Photo Boris Unger
We caught up with PADI AmbassaDiver, Birgitta Mueck, to talk about her passion for wildlife conservation and her work with Crystal Water Film Production…
What inspired you to take up underwater photography & videography?
It all started with my early passion for the ocean and its many charming inhabitants. As a small kid I wanted to spend as much time as possible close to, and in, the water. When my father (who is the founder of Crystal Water Film Production) went out on his diving and filming adventures, I was the little girl in the boat looking overboard watching his bubbles move around, imagining what it was like under the surface. This made me both curious and inspired, and I knew then that I would find myself making those bubbles one day.
As I always loved the feeling of freedom snorkeling gives me, for a long time I was happy just discovering underwater life with only a mask, snorkel, and fins. In 2004, I started to bring a camera underwater while snorkeling. It was at this time, when a group of socializing sperm whales in the blue, pelagic waters of the Azores became my first underwater models! From that very first moment immortalizing my amazing encounter, and the feelings I got to experience with these friendly giants, I knew I was totally hooked! Thanks to the camera, I felt that I could share both my experiences and the interest and awareness I so strongly felt for the ocean, more easily. A good year later, I received my first PADI certification, which opened the door to discovering and documenting the amazing life hidden in deeper waters.
Through your work with Crystal Water Film Production, do you feel that you’ve impacted how others view aquatic environment and conservation?
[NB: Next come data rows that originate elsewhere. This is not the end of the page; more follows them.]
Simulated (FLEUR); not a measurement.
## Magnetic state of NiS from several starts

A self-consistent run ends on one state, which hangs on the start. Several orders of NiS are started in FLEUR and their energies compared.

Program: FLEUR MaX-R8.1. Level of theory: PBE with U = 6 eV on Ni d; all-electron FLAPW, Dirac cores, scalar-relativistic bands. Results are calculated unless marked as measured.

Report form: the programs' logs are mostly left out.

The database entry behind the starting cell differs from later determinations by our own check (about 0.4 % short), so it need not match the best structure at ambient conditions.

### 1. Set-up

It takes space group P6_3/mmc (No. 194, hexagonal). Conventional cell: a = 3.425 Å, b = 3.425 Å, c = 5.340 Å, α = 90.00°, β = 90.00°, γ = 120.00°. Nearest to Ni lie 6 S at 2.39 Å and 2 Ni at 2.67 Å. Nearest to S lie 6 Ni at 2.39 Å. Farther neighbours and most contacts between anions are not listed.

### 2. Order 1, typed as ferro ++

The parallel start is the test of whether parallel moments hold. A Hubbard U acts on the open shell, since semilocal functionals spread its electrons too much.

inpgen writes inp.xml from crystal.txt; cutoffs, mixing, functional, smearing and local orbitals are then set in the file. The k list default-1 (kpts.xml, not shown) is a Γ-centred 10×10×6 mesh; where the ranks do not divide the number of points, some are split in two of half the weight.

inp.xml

Yes, we receive many e-mails from people who express their great appreciation for the work we do, emphasizing how our films and documentations have an eye-opening effect on them. I feel that our work does impact others’ views on aquatic environment and conservation.
Photo Christian Tousignant
Are there any environment and wildlife conservation issues that you feel are particularly important at the moment?
I would like to highlight Marine Protected Areas and the importance of developing more, and bigger, ‘no take’ zones. A ‘no take’ zone is a protected marine area where all fishing pressure is removed completely, providing areas where fish are able to reproduce, spawn and grow to their adult size. Only a small fraction of the world’s oceans are protected today, and the vast majority of existing marine reserves need much better management to control the illegal fishing happening in them. During our recent film expedition, when recording ‘Life Against All Odds’, we were sailing and diving in the Mediterranean, Atlantic and in Scandinavian waters to document the difference between protected and non-protected marine areas. The difference we experienced truly was impressive, especially in the well managed ‘no-take’ zones.
What has been your most memorable diving experience?
That is a very difficult one as there are so many amazing diving experiences of various kinds! One of them was when we were searching for sharks in Nordic waters. We dedicated two years to the expedition, sailing and diving; trying to find, and film, cold water sharks in the waters of Scandinavia, Scotland and Ireland. We saw various species, from the smallest velvet belly sharks to huge basking sharks. During the entire two years, we searched for the spiny dogfish, a shark normally found in Scandinavian waters. The spiny dogfish was once one of the most abundant sharks, but, due to overfishing, its populations have decreased by at least 95% in European waters during the last two decades. Since this shark species is a late maturing fish, where the females mature at an age of 18–21 years, giving birth to only a small number of living offspring (2-11) after a two-year gestation period, it’s been very hard for the population to recover. After two years of searching, when our deadline for the film was almost upon us, we made one final dive on a 300 meter deep drop off in Norway. This was when we finally met the spiny dogfish! Not content with that, however, the sharks were attracted to our film lamps and suddenly there were hundreds of spiny dog fish surrounding us – both underneath and above us, they were everywhere! Imagine the sight of hundreds of hammerheads but with spiny dogfish! After so much time and effort searching for this shark species, it was a truly unbelievable experience.
Photo Armin Mueck
Do you think it’s a diver’s responsibility to encourage the wildlife conservation of our oceans?
Yes, as divers we are lucky enough to experience the joy and beauty of the underwater world. With this knowledge, and pleasure we get from the ocean, also comes a responsibility to protect and encourage conservation. The great experiences we get while diving, and our strong passion for marine places and wildlife, make divers an inspiring and informed source of information. To actively share our knowledge and passion with others is a good start to encourage and spread the word about the importance of ocean conservation.
Do you have any tips for aspiring divers / underwater photographers?
The first thing, before even bringing the camera underwater, is to be comfortable underwater and with your dive skills, especially buoyancy. It helps a lot to spend time familiarizing yourself with your camera equipment in a controlled setting above water so that you don´t end up struggling to find the settings underwater, missing out on good shooting opportunities. Try to gain knowledge about what you are photographing and to study the animal´s behaviours. Always remember that the welfare of the marine life comes first. No picture is worth taking if it has a negative impact on the wildlife.
What does MyPADI mean to you?
For me MyPADI means to inspire others, raise awareness and share my passion for the ocean.